Those that have never lived in a port city often have no idea on how variable their landscape is. A ship of a certain size can be longer and higher than many buildings, and its skyline can change with the arrival of sizeable volumes of colours that can be quite different from those of the buildings. However, this game is far from being reserved to ships.
Ports are, as cemeteries, areas in which architecture develops along particular lines. On the former, aesthetic rules can be taken far from what is allowed in the city of the living; in ports, what is utilitarian clearly takes control, as well for buildings as for any foreseeable contraption. There are outstanding port buildings, which have outstanding architectures, but most are rather limited in that sense, with multiple additions and improvements that are often without much architectural interest. When you focus on mobile contraptions, especially on freight ports, a world of vehicles, cranes and bridges opens and can easily become surprising.
The new crane (left) and the former, still in use model
Some days ago, walking by the port of La Coruña, I saw one of the new cranes in motion. Just a few decades ago the former, wood-cabin cranes were substituted by new, higher, steel ones, that as the former moved along railroad tracks. About a decade ago new cranes, a bit higher, moving on tires, were introduced. Seeing one such machine when they go from one wharf to another, moving very slow, is not without reminding the motion picture “Despicable me” and Gru’s car: high, with a permanent air of instability, and in fact seeming a toy… but for its overwhelming weight.
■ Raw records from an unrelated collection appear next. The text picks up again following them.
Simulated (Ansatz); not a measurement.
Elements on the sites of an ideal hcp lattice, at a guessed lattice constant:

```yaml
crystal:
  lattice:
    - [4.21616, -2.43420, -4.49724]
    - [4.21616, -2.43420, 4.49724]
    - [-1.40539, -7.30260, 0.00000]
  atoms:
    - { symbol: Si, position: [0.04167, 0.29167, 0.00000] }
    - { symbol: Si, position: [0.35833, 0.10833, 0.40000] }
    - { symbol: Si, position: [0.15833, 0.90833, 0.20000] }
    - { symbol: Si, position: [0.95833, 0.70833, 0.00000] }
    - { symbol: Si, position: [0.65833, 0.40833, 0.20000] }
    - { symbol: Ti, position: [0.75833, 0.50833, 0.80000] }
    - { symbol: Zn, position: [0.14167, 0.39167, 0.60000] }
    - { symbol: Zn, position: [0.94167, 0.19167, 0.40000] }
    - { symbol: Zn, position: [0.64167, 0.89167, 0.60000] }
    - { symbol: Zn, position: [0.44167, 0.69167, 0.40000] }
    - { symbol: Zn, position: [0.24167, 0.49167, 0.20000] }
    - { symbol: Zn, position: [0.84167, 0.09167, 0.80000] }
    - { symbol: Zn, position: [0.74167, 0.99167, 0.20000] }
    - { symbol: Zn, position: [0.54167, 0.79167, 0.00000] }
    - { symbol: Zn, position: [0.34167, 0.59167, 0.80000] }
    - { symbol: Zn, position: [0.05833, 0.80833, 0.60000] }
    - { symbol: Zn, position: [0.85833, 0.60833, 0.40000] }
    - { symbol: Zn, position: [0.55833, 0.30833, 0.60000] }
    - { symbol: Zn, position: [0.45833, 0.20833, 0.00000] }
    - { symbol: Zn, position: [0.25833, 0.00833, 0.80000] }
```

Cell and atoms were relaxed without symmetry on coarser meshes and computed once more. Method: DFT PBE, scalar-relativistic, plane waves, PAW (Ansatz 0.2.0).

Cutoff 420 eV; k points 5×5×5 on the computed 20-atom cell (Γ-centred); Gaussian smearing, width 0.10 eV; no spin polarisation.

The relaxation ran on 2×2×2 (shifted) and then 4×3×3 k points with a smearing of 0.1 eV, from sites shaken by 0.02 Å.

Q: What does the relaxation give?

The dome on the left protects some solid bulks from the wind
On the other side, the machinery for solid bulk, which sometimes can create allergic outbreaks if dispersed through the air, has a clear urban presence.
The Aerial Lift Bridge
When ports are on busy circulation corridors, the need for bridges appears, and so that for complex solutions. In Duluth the Aerial Lift Bridge is one of the city icons. It was built to grant access to the Minnesota Point peninsula after the opening of a navigation channel through its base. The first years it was a transporter bridge, to be later transformed in the current car bridge with a vertical motion platform that adapts to the air draft of passing ships. Besides, as in many ports in this area of the great lakes, where iron ore is one of the most common bulk freights, the contraptions that allow the transfer of the load from trains to ships are simply impressive (something that can be well perceived on this video about a different port in Michigan http://www.youtube.com/watch?v=rzWwTOt39Es&list=PL7eOOJxsVrlgY0de0Osk7DTF8l2r9ksOb&feature=share&index=3). Such wharfs can only be seen (but not in active) in zones of Spain like Huelva or Almería.
Brest also has a moving bridge at Recouvrance, with a more contemporary structure. It is the main French port for naval repair, so it is common to see many large ships; as a relevant naval station, there are also many other “toys”, but not always visible.
View of Puerto Montt, as seen in the website of the Port Authority (empormontt.cl)
In Puerto Montt the port has less such contraptions; but you can see the Andean volcanoes on the background (something the other three ports can hardly compete with…)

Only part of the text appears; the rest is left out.